3. Node2Vec
Node2vec is an algorithm to generate embeddings based in a corpus generated
from several graphs. To generate the corpus, follow the instructions in chapter
2.1 until the run_joern.py
script, since the model is trained using the CSV files
generated by Joern.
3.1. Run Joern
Joern then needs to be executed with the script
run_joern.py
. Once the execution is done, the .joernIndex is moved to
data/graph.db. A Neo4j DB then loads the data for further processing.
Run the tool with
python ./scripts/run_joern.py ${DATASET} -v ${JOERN_VERSION}
. Use
--help
to see which version are available.
3.2. Training the node2vec model
After run Joern and obtaining the AST and control and data flows, the corpus can be
generated using the run_node2vec.py
script:
python ./scripts/run_node2vec.py /path/to/dataset \
--m node2vec \ # To use the node2vec algorithm
--n {MODEL_NAME} \ # path to where the model will be saved
--vl {VECTOR_LENGTH} \ Size of the vector representaion of each node in the corpus
The model have several parameters which can be tuned for training. See –help for
details. The most important parameter to choose is the vector length of the node
representation: this parameter needs to be the same when generating the embeddings and
train the BLSTM. The values used during testing were 64
and 128
.
3.3. Generate the embeddings for the BLSTM model
After the model training is complete, it’s necessary to generate embeddings which will be used as input for the BLSTM model. These embeddings are saved in a folder with the dataset, in .CSV format. Execute the following script:
python ./scripts/run_embeddings.py /path/to/dataset \
-m node2vec \ # Specify usage of node2vec generated embeddings
-n {MODEL_DIR} \ # Previous trained word2vec/node2vec model
-el {EMBEDDINGS_LENGTH} \ # Size of the embeddings to be generated
-vl {VECTOR_LENGTH} # Size of the vector which represents the node
It’s important that the vector length of the generated embeddings is the same as the one used in the model training.

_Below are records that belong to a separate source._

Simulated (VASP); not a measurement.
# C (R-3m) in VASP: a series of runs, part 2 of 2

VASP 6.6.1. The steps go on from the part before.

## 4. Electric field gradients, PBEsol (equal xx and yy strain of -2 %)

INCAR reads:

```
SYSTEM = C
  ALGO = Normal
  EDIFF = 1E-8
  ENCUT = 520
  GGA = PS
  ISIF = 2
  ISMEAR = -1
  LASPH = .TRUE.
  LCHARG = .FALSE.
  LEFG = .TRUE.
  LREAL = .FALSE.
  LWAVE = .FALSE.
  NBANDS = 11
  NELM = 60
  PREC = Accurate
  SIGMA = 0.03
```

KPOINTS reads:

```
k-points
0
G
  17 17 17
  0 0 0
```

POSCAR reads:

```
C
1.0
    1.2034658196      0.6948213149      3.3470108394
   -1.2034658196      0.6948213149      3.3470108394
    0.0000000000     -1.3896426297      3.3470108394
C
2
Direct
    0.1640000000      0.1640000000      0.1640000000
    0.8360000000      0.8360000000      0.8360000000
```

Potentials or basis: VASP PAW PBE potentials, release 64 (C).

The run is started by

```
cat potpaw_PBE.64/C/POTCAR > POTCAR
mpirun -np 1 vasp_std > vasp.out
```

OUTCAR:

3.4. Train the BLSTM model with the node2vec embeddings
After generating the embeddings, the BLSTM model is ready to use. Execute the following script:
python ./scripts/run_model_training.py /path/to/dataset \
-m bidirectional_lstm \ # BLSTM
-n {MODEL_NAME} \ # path where the model will be saved
-e {EPOCHS} \ # number of epochs
-b {BATCH_SIZE} # Size of the batch used for training
-el {EMBEDDINGS_LENGTH} \ # Size of the embeddings to be generated
-vl {VECTOR_LENGTH} # Size of the vector which represents the node
The embeddings/vector length values needs to be the same as the one used in the embeddings creation process.